Cain accuses Salazar of publicly shaming her over her weight, which led to depression, an eating disorder and self-harm, for example, cutting herself. She alleges that she told others at Nike or NOP and her concerns were ignored.

When Cain was 16-years-old, she claims that she suffered physical and mental abuse at the hands of Salazar. At that time, she was generally considered the the most talented high school track athlete in the US. She alleges that her experience led to depression, an eating disorder, anxiety and PTSD.

The lawsuit describes Salazar as a controller with anger issues. He was apparently obsessed with her weight. He publicly admonished her for gaining small amounts of weight and she alleges weighed her in front of teammates to shame her.

According to the Oregonian, “Salazar told her that she was too fat and that her breasts and bottom were too big,” the lawsuit alleges.

“Nike was letting Alberto weight-shame women, objectify their bodies, and ignore their health and wellbeing as part of its culture,” said Kristen West McCall, a Portland lawyer representing Cain. “This was a systemic and pervasive issue. And they did it for their own gratification and profit.”

This suit is interesting in that Nike athletes sign non-disclosure statements. Blowing the whistle on NOP and Salazar is an act in contravention of the agreement. Kara Goucher, Steve Magness and others have come out against NOP and Salazar.

After an investigation, Salazar was suspended by the United States Anti-Doping Agency during the 2019 Doha World Athletics Championships. He was removed from the meet and his athletes were left without a coach. He received an appealable four year suspension, which has since been upheld by the Court of Arbitration for Sport.

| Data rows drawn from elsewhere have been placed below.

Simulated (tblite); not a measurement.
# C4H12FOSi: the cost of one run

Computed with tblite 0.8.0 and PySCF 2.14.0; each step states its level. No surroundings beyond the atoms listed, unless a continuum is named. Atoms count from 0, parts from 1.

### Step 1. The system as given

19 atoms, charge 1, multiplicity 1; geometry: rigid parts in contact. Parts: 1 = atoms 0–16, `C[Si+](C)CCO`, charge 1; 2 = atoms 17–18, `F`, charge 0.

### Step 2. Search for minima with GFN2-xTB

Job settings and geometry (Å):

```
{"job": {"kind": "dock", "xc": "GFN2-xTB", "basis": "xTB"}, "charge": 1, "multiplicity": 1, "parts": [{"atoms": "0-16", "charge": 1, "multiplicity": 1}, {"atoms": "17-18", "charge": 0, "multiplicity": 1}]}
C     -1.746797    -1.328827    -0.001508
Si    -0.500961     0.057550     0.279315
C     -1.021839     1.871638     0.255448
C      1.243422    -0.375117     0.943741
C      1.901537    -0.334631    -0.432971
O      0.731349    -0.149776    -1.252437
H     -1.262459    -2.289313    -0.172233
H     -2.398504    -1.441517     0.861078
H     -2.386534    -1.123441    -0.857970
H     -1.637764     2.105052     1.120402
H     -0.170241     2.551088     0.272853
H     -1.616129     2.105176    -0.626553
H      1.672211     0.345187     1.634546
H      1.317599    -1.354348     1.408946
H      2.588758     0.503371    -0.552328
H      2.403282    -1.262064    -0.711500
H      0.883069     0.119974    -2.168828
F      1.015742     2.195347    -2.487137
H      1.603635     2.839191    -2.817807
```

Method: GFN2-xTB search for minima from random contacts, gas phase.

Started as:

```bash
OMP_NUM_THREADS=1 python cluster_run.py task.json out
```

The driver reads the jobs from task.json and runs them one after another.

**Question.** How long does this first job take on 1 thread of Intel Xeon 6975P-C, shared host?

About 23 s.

Salazar himself was an elite marathon runner, winning several races including the New York City and Boston Marathons. He earned a silver medal in the World Cross Country Championships. He owns a 2:08:51 personal best in Boston, a non-eligible course for records. His best from New York is 2:09:21, long suspected to be a short course.

Cain ended up suffering from several injuries and not living up to the potential that Salazar thought she would. She abruptly left the NOP back to her parent’s home on the east coast. The New York Times published an article and a first-person video of Cain speaking about the harm that she suffered at NOP.

The lawsuit was filed on Monday in Multnomah County Circuit Court.